Is there a restaurant you’ve always wanted to check out, but haven’t been able to because they don’t take reservations and the lines are out the door?

Here at Yelp, we’re trying to solve problems just like these and delight consumers with streamlined dining experiences. Yelp Waitlist is part of the Yelp Restaurants product suite, and its mission is to take the mystery out of everyday dining experiences, enabling you to get in line at your favorite restaurant through just the tap of a button.

For diners, in addition to joining an online waitlist, Yelp Waitlist provides live wait times and queue updates. For restaurants, it facilitates table management and reduces stress and chaos by the door by allowing guests to sign up remotely. The flow is simple: diners see the current wait times at a Waitlist restaurant and virtually get in line right from the Yelp app.

If you want to know more about the product, check out this related post!

Wait estimates are modeled as a machine learning problem. When you request to be seated at a restaurant through Waitlist, a machine learning model is alerted behind the scenes to generate a prediction. The ability of this model to provide reasonable wait estimates is what makes the online waitlist possible, so you have some bit of AI to thank the next time you enter a line from the comfort of your home.

The prediction endpoint is part of a larger system that enables the generation of the estimated time. This blog post is aimed at describing the Waitlist machine learning system that bridges hungry diners to their tasty food.

The System

As you can imagine, the system needs to be as up to date as possible with the state of the restaurant (e.g., how many people are currently in line), and the many other contextual factors that determine an estimate as accurately as possible. For example, you cannot expect the wait time to extend beyond the closing time of the restaurant. Additionally, there are certain latency requirements to serve a high volume of QPS.

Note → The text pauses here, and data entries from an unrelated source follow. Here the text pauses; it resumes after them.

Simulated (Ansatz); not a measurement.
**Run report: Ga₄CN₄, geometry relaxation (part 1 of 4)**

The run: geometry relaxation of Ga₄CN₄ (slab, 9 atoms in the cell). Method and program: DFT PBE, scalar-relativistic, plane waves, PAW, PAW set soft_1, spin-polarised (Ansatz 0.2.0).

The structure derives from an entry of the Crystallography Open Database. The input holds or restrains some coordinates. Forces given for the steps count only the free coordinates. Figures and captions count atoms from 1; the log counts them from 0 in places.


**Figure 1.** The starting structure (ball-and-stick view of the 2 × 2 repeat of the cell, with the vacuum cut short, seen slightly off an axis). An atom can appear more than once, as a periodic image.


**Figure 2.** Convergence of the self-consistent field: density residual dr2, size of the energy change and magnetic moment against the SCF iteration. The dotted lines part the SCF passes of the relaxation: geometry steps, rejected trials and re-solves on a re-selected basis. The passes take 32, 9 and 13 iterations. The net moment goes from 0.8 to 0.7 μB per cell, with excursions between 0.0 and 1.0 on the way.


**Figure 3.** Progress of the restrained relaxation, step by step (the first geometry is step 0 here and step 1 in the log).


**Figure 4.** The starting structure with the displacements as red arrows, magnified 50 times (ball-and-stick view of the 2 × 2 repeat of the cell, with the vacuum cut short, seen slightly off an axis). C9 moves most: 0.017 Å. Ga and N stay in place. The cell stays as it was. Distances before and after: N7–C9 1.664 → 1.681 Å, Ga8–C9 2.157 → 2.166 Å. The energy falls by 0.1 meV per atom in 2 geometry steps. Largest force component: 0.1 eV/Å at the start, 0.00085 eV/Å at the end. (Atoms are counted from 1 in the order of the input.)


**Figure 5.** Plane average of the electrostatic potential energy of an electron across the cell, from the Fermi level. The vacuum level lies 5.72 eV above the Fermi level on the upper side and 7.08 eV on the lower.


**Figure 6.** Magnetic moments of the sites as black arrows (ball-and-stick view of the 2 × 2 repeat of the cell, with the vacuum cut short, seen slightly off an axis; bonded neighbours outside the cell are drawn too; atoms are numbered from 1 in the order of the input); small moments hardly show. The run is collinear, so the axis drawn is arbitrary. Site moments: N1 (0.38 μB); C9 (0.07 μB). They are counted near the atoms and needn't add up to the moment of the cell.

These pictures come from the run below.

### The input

The system can be broken down into three components:

  1. The offline training pipeline where model iteration, data-wrangling, and ETLs happen.
  2. Online serving which tracks the current state of the restaurant and responds to requests.
  3. Analytics providing model performance reports and analyses.

We chose to use XGBoost as the model to generate wait estimates. Offline training happens via Spark and an optimized XGboost Java Library that helps us meet latency requirements is used online.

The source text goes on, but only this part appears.